This is the new Fidelity Life Insurance Company building on West Pender, designed by McCarter Nairne & Associates. Construction commenced on the $1.6m building in 1959, and it was announced that the company (which already owned a small office in the city) were moving their headquarters here from Regina, rather than moving to Toronto. Harry Cutler was the Canadian manager of the business, and a series of other sibling companies also moved here. A 1961 profile said, “The Fidelity Life Assurance Company is a member of the Friend’s Provident and Century Group of England, whose other Canadian operations include the Pacific Coast Fire Insurance Company, Century Insurance Company, Limited, and The Anglo Scottish Insurance Company, Limited, all operating in the general insurance field.” That was the year this picture was taken.
At least one of the businesses originated in Vancouver; Pacific Coast Fire Insurance. We saw the company’s first office building, developed in 1911 and still standing on Howe Street. It once had a waterfront view but is now two rows behind newer buildings. The building was developed by the National Finance Corporation with J W Horne, and the insurance company could trace its history back to 1894 when James Welton Horne, David Henry Wilson, and Edward Odium deposited 111,845.65 to act as security against potential claims against the business. J W Horne had tried to get the business off the ground in 1890 with five other sponsors. An additional $15,000 was required in 1906, furnished by the Dominion Trust Company.

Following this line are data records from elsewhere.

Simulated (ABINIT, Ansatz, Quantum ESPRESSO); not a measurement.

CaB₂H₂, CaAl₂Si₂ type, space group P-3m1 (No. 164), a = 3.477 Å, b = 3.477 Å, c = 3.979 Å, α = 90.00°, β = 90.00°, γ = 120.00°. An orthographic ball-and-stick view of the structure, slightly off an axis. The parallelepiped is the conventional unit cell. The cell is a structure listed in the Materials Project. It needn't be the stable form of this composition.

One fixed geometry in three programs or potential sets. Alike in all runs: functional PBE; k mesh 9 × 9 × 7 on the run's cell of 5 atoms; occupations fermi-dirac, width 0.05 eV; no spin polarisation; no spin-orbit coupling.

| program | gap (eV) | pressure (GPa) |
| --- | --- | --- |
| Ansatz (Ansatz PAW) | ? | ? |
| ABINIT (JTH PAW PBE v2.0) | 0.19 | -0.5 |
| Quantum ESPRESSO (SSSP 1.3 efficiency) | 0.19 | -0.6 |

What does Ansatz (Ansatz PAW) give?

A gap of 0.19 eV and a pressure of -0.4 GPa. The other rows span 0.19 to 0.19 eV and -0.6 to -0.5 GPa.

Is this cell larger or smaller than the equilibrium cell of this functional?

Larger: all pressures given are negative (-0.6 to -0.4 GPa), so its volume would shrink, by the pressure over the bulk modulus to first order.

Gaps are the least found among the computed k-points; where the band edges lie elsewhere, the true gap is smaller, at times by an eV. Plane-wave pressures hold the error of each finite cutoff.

Five years after they moved in, the businesses were combined as the Century Insurance Company of Canada. They moved offices to the opposite side of the street in the 1980s, and then to Toronto in January 1987. That year the company discontinued activities, and two years later an order was issued winding up the property and business into the Dominion Insurance Corporation. The building originally had angled vertical aluminum sunshades in front of the east-facing windows – a device seen on contemporary buildings like the United Kingdom Building and the City Library. They were replaced with red brick veneer panels on the balconies that continued onto the Pender facade, so that the building appears to have been built in the 1980s.
Today it has a variety of businesses with lawyers, suppliers of polycarbonate sheeting, and designers of blockchain technology (at least for now).